Florida Lawmakers to Take up Workplace Gun Bills

March 27, 2006 (PLANSPONSOR.com) - Florida lawmakers are expected this week to take up controversial measures allowing people to keep weapons locked in their cars while they are at work.

From what news reports labeled as one of the most heavily lobbied issues arising out of theFlorida legislature (See Controversial Gun Law Proposed in Florida ), business lobbyists are opposing two pending bills – one in the state House and one in the Senate, the Tallahassee Democrat reported.

Florida Representative Dennis Baxley’s bill would forbid employers to have workplace rules prohibiting guns in their parking lots – a bill generating employer worries that an office argument or domestic quarrel might escalate with lethal results, if guns are too handy.

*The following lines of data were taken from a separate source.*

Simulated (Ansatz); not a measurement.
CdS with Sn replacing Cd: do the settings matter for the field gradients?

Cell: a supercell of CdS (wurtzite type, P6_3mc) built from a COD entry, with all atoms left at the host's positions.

In a different view of the issue, Florida Senator Durell Peaden’s bill asserts that employers should not be allowed to overrule a section of the federal Bill of Rights.

According to news reports, going up against the combined strength of the business lobby is difficult, even for the National Rifle Association. Peaden’s bill has not moved in the Senate, and Baxley’s was postponed last week in the House Judiciary Committee, which is set to hear it Tuesday.

The workplace gun issue has also been the topic of a legal battle in Oklahoma where the 10th US Circuit Court of Appeals has upheld a lower court’s ruling for Weyerhaeuser Company (Weyco), which fired employees after learning they had firearms in their vehicles in the company’s parking lot (See Weyco Wins Appeal of Gun Policy Lawsuit ).